I spend my best self at work. I'm a day-dweller, with energy in abundance when the sun is out. By the time I make it back home at the end of the day, most of my motivation has disappeared. And yet, the most important elements of my life are outside of work. How do I manage my time and energy so I can still pour it into the things that add beauty, depth, and meaning into ordinary days?
Yesterday, with the Jewish holiday of Tu Bishvat approaching, I had an epiphany.
Tu Bishvat is a minor holiday, celebrating the birthday of trees. Tu Bishvat began as a way evaluate and manage time. All fruit that grew before Tu Bishvat was taxed for the previous year, and all fruit that grew after Tu Bishvat was taxed for the next year. Tu Bishvat, one of Judaism's multiple New Years, is celebrated with a seder of wine and mediterranean fruits. It can be an opportunity to take stock of what we are cultivating, and what we want to nourish in the year to come.
This year, I want to intentionally cultivate the experience of Sacred Time. What do I mean by Sacred Time? It's a hard thing to put into words, but I would say that for me it is the feeling of being completely present in a moment. It's that great, infinite Now that exists when we stop thinking about the past or future. It's the sensations of warmth or light or coolness or soft rest. It's the feeling of my shoulders dropping, suddenly relaxed.
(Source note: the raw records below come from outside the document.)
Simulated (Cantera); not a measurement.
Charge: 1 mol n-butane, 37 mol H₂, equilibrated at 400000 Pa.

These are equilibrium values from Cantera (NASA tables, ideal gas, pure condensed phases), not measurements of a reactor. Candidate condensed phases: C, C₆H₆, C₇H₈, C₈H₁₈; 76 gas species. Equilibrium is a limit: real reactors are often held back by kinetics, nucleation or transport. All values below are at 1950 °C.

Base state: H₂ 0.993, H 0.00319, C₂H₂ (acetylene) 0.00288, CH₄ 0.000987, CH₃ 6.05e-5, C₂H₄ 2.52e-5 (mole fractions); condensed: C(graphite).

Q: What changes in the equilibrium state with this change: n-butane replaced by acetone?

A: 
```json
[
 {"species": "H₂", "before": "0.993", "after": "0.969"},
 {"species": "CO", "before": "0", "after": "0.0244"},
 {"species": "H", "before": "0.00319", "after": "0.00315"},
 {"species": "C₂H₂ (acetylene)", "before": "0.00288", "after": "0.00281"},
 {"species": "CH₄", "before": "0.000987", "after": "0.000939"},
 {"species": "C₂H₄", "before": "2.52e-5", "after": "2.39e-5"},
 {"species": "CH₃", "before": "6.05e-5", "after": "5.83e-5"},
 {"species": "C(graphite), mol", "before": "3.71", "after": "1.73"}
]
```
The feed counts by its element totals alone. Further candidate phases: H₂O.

In February, my habit for the month is practicing Gratitude. This every-day practice has led me to that portal of Sacred Time, to connecting more deeply with life around me. It's helped me remember the ordinary things that elicit joy, and helped me remember to choose them. Gratitude has been a door that I forgot even existed.
Lately, I've been wildly fascinated by personal finance. I am constantly learning new information and evaluating our financial picture to help it lead towards the life Janet and I want to experience. It's been powerful, and I'm so grateful of the luxury of steady income and the ability to plan.
Yesterday, I realized that time and energy is just like our budget. Our budget, precise and calculated, is the key heartbeat that allows our financial dreams to start taking shape. If we want more of one thing, we have to take money away from something else. It's an ebb and flow, dictated by our choices. I use helpful tools like automating monthly bills and establishing account-reconciling routines.
I've realized that I can use this concept to explore Sacred Time. My energy is finite. There's only so much of it in a day, in a week. If I want enough energy outside of work to do the things that bring me more deeply in to the present moment, then I need to budget that energy.
Not everyone thrives on routine, but I know it's something that helps me. It takes away the fatigue of decision-making, and helps me fit the most important elements into my day. Sacred Time -- that connection to the world when you feel completely content, nourished, and aware -- looks different to everyone. The portal to that state of being is different for everyone too.
This month, I'm searching for that door via Gratitude. This year, I'm exploring it through Judaism's own cycle of Sacred Time and through the cycle of my own ordinary days.